Saturday, September 20, 2025

Reproducible Randomness in Bioinformatics (or: why -s 42 keeps saving your day)

If you’ve ever subsampled a giant FASTA only to realize you can’t recreate the exact same subset later, you’ve felt the sting of non-reproducible randomness. Tools like seqtk fix this with a wonderfully simple trick: seeding the random number generator.

Here’s the intuition:

  • Random ≠ unpredictable (for computers). When tools say “random,” they almost always mean pseudorandom—numbers produced by a deterministic algorithm.

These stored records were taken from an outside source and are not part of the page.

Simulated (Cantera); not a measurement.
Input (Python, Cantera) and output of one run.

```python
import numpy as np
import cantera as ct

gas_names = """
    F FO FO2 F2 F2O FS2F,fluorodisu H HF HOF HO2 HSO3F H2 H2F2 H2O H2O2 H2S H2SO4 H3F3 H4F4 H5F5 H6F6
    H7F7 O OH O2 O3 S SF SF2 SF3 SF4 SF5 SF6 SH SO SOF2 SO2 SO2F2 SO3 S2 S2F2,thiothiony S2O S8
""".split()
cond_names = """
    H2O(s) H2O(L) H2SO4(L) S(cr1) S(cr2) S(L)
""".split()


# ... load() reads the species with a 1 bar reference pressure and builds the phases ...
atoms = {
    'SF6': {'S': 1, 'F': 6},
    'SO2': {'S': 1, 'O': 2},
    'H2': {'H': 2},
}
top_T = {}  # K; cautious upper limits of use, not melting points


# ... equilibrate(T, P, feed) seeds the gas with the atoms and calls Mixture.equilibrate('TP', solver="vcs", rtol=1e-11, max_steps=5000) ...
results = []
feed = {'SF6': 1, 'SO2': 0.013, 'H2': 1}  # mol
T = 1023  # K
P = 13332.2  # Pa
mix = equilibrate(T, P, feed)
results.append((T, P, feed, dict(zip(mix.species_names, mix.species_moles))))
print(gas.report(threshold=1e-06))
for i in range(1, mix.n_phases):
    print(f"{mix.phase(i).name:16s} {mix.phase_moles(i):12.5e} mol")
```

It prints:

  • Same seed → same stream. Initialize the pseudorandom number generator (PRNG) with a specific seed (e.g., -s 42) and you’ll get the same “random” sequence every time.

  • Determinism + streaming algorithms = scalable & reproducible. For tasks like sampling k sequences from a multi-FASTA, reservoir sampling lets you make a single pass over the data (great for huge files) while the seeded PRNG ensures repeatable picks.

Concretely, seqtk sample -s 42 input.fa 100 will always select the same 100 sequences in the same order (given the same input). Change the seed, change the sample—but it’s still perfectly reproducible for that new seed.

Why it matters:

  • Scientific rigor: you (and reviewers) can reproduce figures exactly.

  • Debugging: if something looks odd, re-run with the same seed to isolate variables.

  • Collaboration: share the seed so teammates can replicate your subset.

Below is a tiny Python script that mirrors seqtk sample behavior for FASTA files:

  • If you pass a fraction (e.g., 0.1), it does Bernoulli sampling: keep each record with probability p.

  • If you pass an integer (e.g., 100), it does reservoir sampling for exactly k sequences (or fewer if the file has < k records).

  • The -s/--seed flag pins the PRNG so runs are reproducible.

  • Works on stdin or .gz files, and wraps sequences neatly.


Python: fasta_sample.py (seeded, stream-safe, seqtk-style)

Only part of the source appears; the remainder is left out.